Gitlab Runners

Gitlab Runners are the core component to execute your automation for the Gitlab platform.

Concepts

Runners are pretty simple to manage. It consists on a golang binary which is deployed in a platform which can be a vm, container, etc. A platform can have one or more Gitlab Runners. Then, a runner can have one or more executors, but only one executor executes your jobs. An executor can be a shell, a docker container, ssh to jump to another host, or an orchestrator like Kubernetes, VirtualBox, or AWS.

Registration

After a runner is set up, it needs to be registered in Gitlab using gitlab-runner register. By default a runner does not have any tags associated. Tags are important to allocate pipeline jobs so they can be executed in runners. If a .gitlab-ci.yml stage section does not have a tag associated it will not be executed as it does not have an executor associated with it. Furthermore, defined tags in a stage section must match runner tags.

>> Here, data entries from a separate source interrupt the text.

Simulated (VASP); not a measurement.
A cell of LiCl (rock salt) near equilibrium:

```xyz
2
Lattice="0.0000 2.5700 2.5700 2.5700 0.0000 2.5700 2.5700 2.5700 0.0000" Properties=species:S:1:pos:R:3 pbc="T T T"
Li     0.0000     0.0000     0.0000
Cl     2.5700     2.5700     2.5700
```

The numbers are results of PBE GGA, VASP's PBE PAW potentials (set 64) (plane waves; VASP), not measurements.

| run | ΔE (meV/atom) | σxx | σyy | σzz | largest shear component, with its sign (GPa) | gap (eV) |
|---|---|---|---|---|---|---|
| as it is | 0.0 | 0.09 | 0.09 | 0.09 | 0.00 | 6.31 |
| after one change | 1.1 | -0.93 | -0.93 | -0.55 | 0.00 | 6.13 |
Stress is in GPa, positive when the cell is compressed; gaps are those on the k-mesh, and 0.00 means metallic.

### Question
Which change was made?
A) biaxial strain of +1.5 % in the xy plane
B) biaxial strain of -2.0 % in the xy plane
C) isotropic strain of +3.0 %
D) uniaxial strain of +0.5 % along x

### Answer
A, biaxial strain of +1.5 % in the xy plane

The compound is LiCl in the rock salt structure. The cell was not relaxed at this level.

For example, If a runner has tags build, test, deploy and the stage section defines an executor build, then that pipeline will be executed in the runner; howver, if the stage section defines tags deploy,release, then it will not be executed as the runner does not have the release tag associated with it.

Configuration

The main config file for a gitlab-runner is /etc/gitlab-runner/config.toml. Here you can add runners, configure global environment variables for each runner, build and cache dir location, etc. This is being read every 3 seconds by default, if it encounters a change in the common configurations, it will reload the new configs. Configs associated to networking and others will require a full service restart.

Environment variables defined in a runner config will be overriden if the envar is also defined in the pipeline definition as these variables have precedence over the config file.